Saturday Night: Southern Culture on the Skids at the Continental Club
Photos by Jay Lee
Southern Culture on the Skids Continental Club March 30, 2013
There was a time when there was no more electrifying experience to be had than taking in a Southern Culture on the Skids show. Anything could happen, from flying chicken bones to booty-shakin' the night away, and it usually did.
Happily, Saturday night was as electrifying and as silly as ever as SCOTS hunkered down on Main Street and took over the Continental Club for their annual weekend double dose of twisted trailer-park mayhem.
The band came out looking like they usually do, tastier than a bucket of fried chicken. Lead singer and guitarist Rick Miller played the part of Colonel Sanders, decked out in a sharp, smart thinly-striped white suit.
Bassist Mary Huff still holds the title of queen of the crazy outfits, with her glittery gold tights, white miniskirt and stark matching cowboy boots. Her infamous beehive is definitely decreasing in size, though.
Drummer and maraca-shaker extraordinaire Dave Hartman earns the award for most normally dressed SCOTS member of the night in simple jeans and a button-down. Switching gears altogether, he opted to stand in a straight line with the rest of band at the front of the stage, but still played standing up as he always does.
The audience was not as dolled up as one might usually find at SCOTS shows, but there were at few lasses holed up to the right of the stage waiting for their chance to shimmy-shack shake the night away.
When the band took the stage, Miller broke out a vintage black Dan Electro guitar with flecks of glitter that accompanied his brand of twangy rockabilly and electrified surf nicely. SCOTS opened the two-hour set with Huff, who would don everything from kitschy sunglasses to bunny ears, singing "Nitty Gritty."
The trio's latest release Zombified, a reissue of their Australian-only 1998 EP that sounds like the Misfits gone country, got some play, but mostly the band stuck to crowd favorites like "Too Much Pork For Just One Fork," "Dirt Track Date," "Meximelt," "Greenback Fly," and of course "8 Piece Box."
Miller broke down into storytelling mood a few times during the night, recalling that "Camel Walk" was written during a stint at a Motel 6 while he and Huff (clad in only her underwear) were camped out watching Mysteries of the Ancient Pyramids. Ah, fond memories of nights spent in cheap motels.

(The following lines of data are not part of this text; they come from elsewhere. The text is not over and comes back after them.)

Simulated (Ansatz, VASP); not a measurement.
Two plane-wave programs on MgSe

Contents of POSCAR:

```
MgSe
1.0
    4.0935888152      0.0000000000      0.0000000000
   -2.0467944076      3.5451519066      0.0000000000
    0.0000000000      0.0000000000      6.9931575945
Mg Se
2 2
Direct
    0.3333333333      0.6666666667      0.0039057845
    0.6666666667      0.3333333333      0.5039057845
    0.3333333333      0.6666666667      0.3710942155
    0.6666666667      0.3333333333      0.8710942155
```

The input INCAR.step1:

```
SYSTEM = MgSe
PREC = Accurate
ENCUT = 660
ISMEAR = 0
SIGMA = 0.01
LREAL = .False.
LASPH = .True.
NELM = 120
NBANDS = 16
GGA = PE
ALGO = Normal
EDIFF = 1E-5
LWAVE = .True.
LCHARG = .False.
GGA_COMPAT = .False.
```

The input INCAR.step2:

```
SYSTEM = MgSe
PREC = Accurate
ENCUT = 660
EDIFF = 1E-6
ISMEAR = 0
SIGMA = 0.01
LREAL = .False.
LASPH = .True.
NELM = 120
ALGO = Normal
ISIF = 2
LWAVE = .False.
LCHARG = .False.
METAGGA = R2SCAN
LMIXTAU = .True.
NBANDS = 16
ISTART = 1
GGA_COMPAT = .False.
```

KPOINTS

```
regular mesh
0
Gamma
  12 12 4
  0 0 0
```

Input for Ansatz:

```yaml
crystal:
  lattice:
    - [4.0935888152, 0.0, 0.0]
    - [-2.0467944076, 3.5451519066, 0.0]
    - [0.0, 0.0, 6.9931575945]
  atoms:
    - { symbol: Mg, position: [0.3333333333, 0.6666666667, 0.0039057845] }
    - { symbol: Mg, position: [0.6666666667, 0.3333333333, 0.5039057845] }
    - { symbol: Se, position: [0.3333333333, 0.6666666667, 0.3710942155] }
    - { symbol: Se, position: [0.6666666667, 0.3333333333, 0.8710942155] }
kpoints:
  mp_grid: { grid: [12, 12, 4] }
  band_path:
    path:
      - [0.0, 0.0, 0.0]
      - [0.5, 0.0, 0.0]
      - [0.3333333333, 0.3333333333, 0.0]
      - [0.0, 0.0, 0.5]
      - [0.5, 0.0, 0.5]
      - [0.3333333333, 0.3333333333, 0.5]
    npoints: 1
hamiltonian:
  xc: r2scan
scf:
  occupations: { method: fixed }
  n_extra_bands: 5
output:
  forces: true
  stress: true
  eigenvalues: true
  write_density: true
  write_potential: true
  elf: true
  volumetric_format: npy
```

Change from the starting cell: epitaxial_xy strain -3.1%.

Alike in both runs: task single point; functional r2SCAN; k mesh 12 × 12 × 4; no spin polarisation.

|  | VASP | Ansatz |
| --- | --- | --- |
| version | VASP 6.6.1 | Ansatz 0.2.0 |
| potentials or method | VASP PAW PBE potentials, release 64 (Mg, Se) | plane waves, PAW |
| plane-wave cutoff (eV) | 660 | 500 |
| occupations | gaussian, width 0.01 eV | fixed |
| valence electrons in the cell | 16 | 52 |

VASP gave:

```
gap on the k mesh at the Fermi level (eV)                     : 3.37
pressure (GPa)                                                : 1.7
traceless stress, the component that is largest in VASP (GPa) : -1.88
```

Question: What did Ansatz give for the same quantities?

By the time the band got to "High Life," the crowd (more sedate than usual) was swaying together as one, and almost handclapping in unison when the band went into a rendition of "Put Your Teeth Up On the Window Sill."
Slowly but surely, the band got to the business of crowd-sourcing the audience for participation in the onstage chicken shack strut that usually ensues at SCOTS shows, and knew all the "regulars" on a first-name basis. At most there were six or seven takers, one of whom included a guy proudly decked out in brightly painted overalls.
Then out came the bucket of fried chicken, which prompted the merch girl, clad in a pink feather boa, to indulge drummer Hartman with tiny bits while dancing around him exotically. He never even missed a beat.
Rumor has it that during Friday night's show, the band forgot the chicken and opted instead to throw out banana pudding in the form of neatly sized snack packs to the waiting crowd. Lucky bastards.
All in all, it was exactly what a Saturday-night SCOTS show should be: fun and, er, tasty. The band even managed an encore, but no thanks to a crowd that just stood around waiting, almost in vain.
Eventually Miller broke out a Flying V guitar and erupted into "Banana Puddin'" and "Shotgun," which finally sent the crowd into a tizzy, but we never got any of those rumored snack packs.
Personal Bias: I'm a sucker for hot guitars especially if they once came from an American mail-order catalog like Sears, and Miller has a showcased his chicken'-pickin' talents on more than a few of them during his annual stints in Houston.
The Crowd: Rockabilly guys and dolls, college-age beer drinkers (possibly a few first-timers among them), silver foxes, and one older female Flamenco dancer but sadly not enough takers willing to join her.
Overheard In the Crowd: "I've got pink boa feathers all over me."
Random Notebook Dump: A certain member of SCOTS claimed he was eyeing a beat-box drum machine at Rockin' Robin Guitars. If you've had your eye on it too, better giddy on up before it's gone.